4.) Did Jackie have an impact on women trying to become less traditional?
Yes and no. No during the early time as First Lady when she defined herself pretty much as wife, mother and hostess but more so as she began to travel, discuss issues like nuclear armament reduction, etc.  And definitely yes after the White House - almost too much so because her marriage to Onassis seemed so shocking to traditionalists because of their difference in age and national citizenship.

5.) Did John treat Jackie as an equal to him while he was in office?
Hard to know the full truth on that since she really kept that aspect of their life as private as she could; he did not initially think of women as posessing the same intellectual capacity because many women did not have the level of professional experience that men did - it was very segregated in that women were still being socialized along the accepted rule that their place was in the home and with children, not in politics; all that said, the more Jackie expressed her opinion, made observations about political situations, and shared what she witnessed in foreign countries without him, the more he grew to respect her intellect.

6.) Was the way Jackie was raised bring out her independent and confident women ways?
I think it was in part just the way she was, no matter how she was raised - she was highly, highly individualistic and even though she seemed to follow all the rules of polite society and etiquette on the surface, beneath the surface she admitted to having a bit of a subversise thinking and did not want to follow the rules - that really outraged and horrified her mother who was very old-school.

7.) Did Jackie's fashion impact the women of the U.S.?
Very much so - hat, dresses, sunglasses, gloves, were all copied and were more youthful and even those who were older adapted the "Jackie Look" for themselves.

8.) Did Jackie have a positive impact on the U.S?
This is a tough one to answer - I would say definitely yes at the time she was in the White House and now she is becoming such an icon that she is almost mythological like Napoleon or Cleopatra - the one-named legend of Jackie.

9.) Has Jackie impacted your life or the way you live?
Besides my two-volume history on the First Ladies, I also wrote a book on the Kennedy family in the White House and also a biography of her - from all that research and writing, I think that I worked on expanding the range of historical subjects beyond just American history as a result of the way she thought; also my understanding of mythology and the way public figures all play a specific role in the imagination of the general public as part of a large and shared narrative story; also, perhaps my efforts to always improve the quality of my writing.
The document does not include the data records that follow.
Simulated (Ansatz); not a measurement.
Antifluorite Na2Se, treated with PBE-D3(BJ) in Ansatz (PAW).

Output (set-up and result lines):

10.) How did Jackie impact society?
Her husband's funeral and the way she conducted herself was considered to be as Charles De Gaulle put it, "gave the word an example of how to mourn" - she created a system to forever keep the White House preserved, she also gave respect to the American arts and encouaged the idea that the US was equal in many areas of the arts, and finally her work on historic preservation in Washington was copied in many other large cities and small towns.